On Saturday 7th March our guest speaker was Anne Bradley. She is the Curator for Social and Moral History at the National Mining Museum near Wakefield. Anne reminded us that the Museum has many records in its archives that are accessible for researchers. Many of these records include the history of the Museum, where a shaft was sunk in the 18th century up to the closure of the pit in 1985. The pit was then modified in order to create a museum in 1988. In 1995 it obtained National status which reflects the history of coal mining in England.
Pit banners have a long history and one firm, George Tutill of London, manufactured them for almost two hundred years. The firm provided more than three quarters of the total output for England.

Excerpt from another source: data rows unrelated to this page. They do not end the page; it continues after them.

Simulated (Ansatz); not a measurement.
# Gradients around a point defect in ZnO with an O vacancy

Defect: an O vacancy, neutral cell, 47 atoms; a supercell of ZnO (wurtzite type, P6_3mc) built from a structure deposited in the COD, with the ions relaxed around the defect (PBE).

The banners were created for individual pits or coalfields. They represented the solidarity and pride felt by miners. They were displayed on Gala days when marches were organised annually and accompanied by brass bands. They might be used at rallies, strikes or during times for celebration. At first, they were made by hand then in the late 19th century, they were manufactured in factories. They were often illustrated with figures or symbols that reflected the spirit of the miners and of the trade union movement that was developing at the same time. An example shown was for the Rothwell miners which had a miner holding a bundle of sticks which was a symbol of solidarity and strength. Others portrayed justice, friendship and shared help. A recent banner for the Durham coalfield portrayed a group of figures one of whom was the politician Tony Benn.
The banners were colourful and a source of great pride for those who handled them. On marches they could also be difficult to handle if the weather was windy or wet.
Anne, who was a very interesting and enthusiastic speaker, reminded us that there are a number of banners on that the public can see at the Museum along with many other exhibits in a new and refurbished display.
On Saturday 7th December members and visitors were treated to Christmas cake, cheese, mince pies and a hot drink. A surprise was being greeted by a medley of tunes from the Crofton Silver Band. We knew that Roger Hine, chairman and concert secretary, would be there to tell us about the history and progress made by the band since 1873 but the presence of the band was an extra delight. Its first recording was made in 1895 while fully decked out in uniform with John Stead as its first conductor.
Roger then informed us of how by the 1930s the band practiced at the Royal Oak pub, which is still there opposite Crofton Academy.
It disbanded from 1939 to 1945 because of the war. However it was discovered that on starting up again a number of instruments were either missing or damaged. The National Coal Board helped by starting to sponsor the band and by 1955 was renamed the Nostell Priory Colliery Band.
When the pit closed in 1993 the band was renamed the Crofton Silver Band.
An exchange arrangement was created with a German band from Hagen in the Ruhr valley in 1971. Roger would take a break from his talk while the band played a number of carols and Christmas songs in which we were all invited to sing along.
A feature of the composition of the band over the years, was that often members would often come from the same family. This would mean that a father and his son could be playing or siblings from the same family. Some had a fifty-year family link with the band.
Venues varied from local working men’s clubs to the Great Yorkshire Show and from Crofton High to the park bandstand in Filey
The band also entered a number of contests, often winning prizes at a Yorkshire regional level to National ones.
The talk and music provided, proved highly enjoyable, and members had a chance to look at a display of photos and books that covered the band’s history with a variety of photos and books.
The next meeting will be February 1st when John Rumsby will provide a talk called ‘Yours for Eternity.’